Despite the enhanced separation that hyper-converged infrastructure can offer, it's better to mix environments and use rules to create a hardware-independent workload balance.

Hyper-converged infrastructure enables new levels of workload separation, but the recovery and performance benefits of mixing test and production environments still outweigh the advantages of isolated clusters.

Virtualized workloads are standard in the modern data center. There's virtualization in core production systems, test and dev environments, and virtual desktops. Each workload typically has its own resource needs and can affect your infrastructure differently.

For example, a virtual desktop infrastructure (VDI) can zap storage and cause I/O spikes. When you couple the performance aspects with the critical nature of your production environment, it's tempting to separate your test and production environments from each other and other workloads.

Using separate clustered hardware environments enables you to stage one environment geared for heavy I/O -- your production environment -- and create another environment to support a workload with a more demanding CPU need -- your test and dev environment. This ensures that each workload has the resources and availability it needs based on its criticality.

Hyper-converged infrastructure provides the ideal platform for creating these silos for your various test and production environments. You can set up multiple hyper-converged infrastructure appliances and have one dedicated to VDI and another to your core production environment. These mini-clusters create an ideal separation for workloads, but the approach has some downsides.

Disadvantages of clustered test and production environments

Hyper-converged infrastructure enables you to tune infrastructure and software according to the workload's needs, but it comes at a cost -- and not just the price tag.

Mini-clusters of hosts dedicated to a single purpose have limited failover capacity. You should design all the clusters with an N-1 redundancy so they can handle the failure of a single host. The cluster could be 4 nodes in a hyper-converged infrastructure frame or 15 nodes in a traditional rack deployment; both can support the loss of a single host, but they have different restart times.

If you have 50 VMs per host in both the 4-node appliance and the 15-node rack, the 4-node system must restart 50 VMs across 3 hosts, or just fewer than 17 VMs per host. In the 15-host situation, you're restarting 50 VMs across 14 hosts, or just fewer than 4 VMs per host. That is a pretty big difference in recovery time.

When it comes to recovery, larger clusters make a difference, but the criticality of the workload also plays a role. Clusters should be designed with an N-1 aspect, but what happens when you lose more than one host?

A hyper-converged infrastructure platform might change how you adjust the rules in relation to its various features, but it shouldn't stop you from mixing environments.

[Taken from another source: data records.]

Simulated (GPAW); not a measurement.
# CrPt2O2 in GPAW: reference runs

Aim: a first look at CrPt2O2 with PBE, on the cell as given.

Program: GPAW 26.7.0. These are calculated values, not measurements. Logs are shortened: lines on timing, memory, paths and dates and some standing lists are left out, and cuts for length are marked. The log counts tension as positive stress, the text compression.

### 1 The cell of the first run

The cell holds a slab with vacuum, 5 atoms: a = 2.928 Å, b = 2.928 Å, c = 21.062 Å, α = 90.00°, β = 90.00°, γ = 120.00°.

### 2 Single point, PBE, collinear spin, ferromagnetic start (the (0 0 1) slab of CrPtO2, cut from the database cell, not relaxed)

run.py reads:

In a pure production environment, losing two hosts can cause a scramble for resources as the VMs come back online. If everything on that cluster is mission-critical, there are no workloads you can bump to speed the recovery of the most important VMs.

If your test and production environments share the same hosts, you can shut down the test and dev workloads to give additional resources to your production systems. This can keep core systems online and give you additional time to recover the failed hosts.

Besides the recovery reasons to mix workloads, the performance aspects can also help you optimize your hardware platforms. Mixing high-CPU workloads with intense memory workloads can prevent workloads from taxing one element of the infrastructure. This enables you to take a more balanced approach when buying your hardware platforms instead of having to scale up one element of the hardware platform for a specific workload need, which can be difficult to do with hyper-converged hardware platforms.

Mix environments to get the best of both worlds

At first glance, the needs of a VDI still point toward separation being the better option despite the recovery and performance advantages of mixed test and production environments. Separating workloads ensures that a resource-hungry VDI environment doesn't cause issues with core production. But hypervisors enable you to restrict and reserve resources or resource pools to support VDIs. VDI and production workloads are subject to rules that you can create and control.

A hyper-converged infrastructure platform might change how you adjust the rules in relation to its various features, but it shouldn't stop you from mixing environments. It takes additional effort to create the rules and guidelines, but once you do, the workload balance becomes hardware-independent.

As you replace infrastructure, you don't have to go through the same effort trying to balance the hardware platforms when you repurchase infrastructure. This gives you all the benefits of mixing production with test and dev environments along with the stability and portability of the rules and restrictions that your virtual controls give you.

This logic applies to both a single hyper-converged infrastructure appliance and multiple hyper-converged clusters as long as the restrictions on the rules are properly set. It might be ideal to limit I/O on a storage pool that has VDI on it to prevent issues during a boot storm or to limit memory usage during the same boot storm. Test and dev environments might have rules that prevent excessive use of memory or CPU during peak production hours or during a failover.

By mixing the workloads on a hyper-converged infrastructure platform, you can squeeze the lower tier resources in favor of more production resources. You might, for example, reduce CPU time on a VDI environment in favor of production during a failover event. You can use these types of rules to preserve your core production at the expense of less important functions.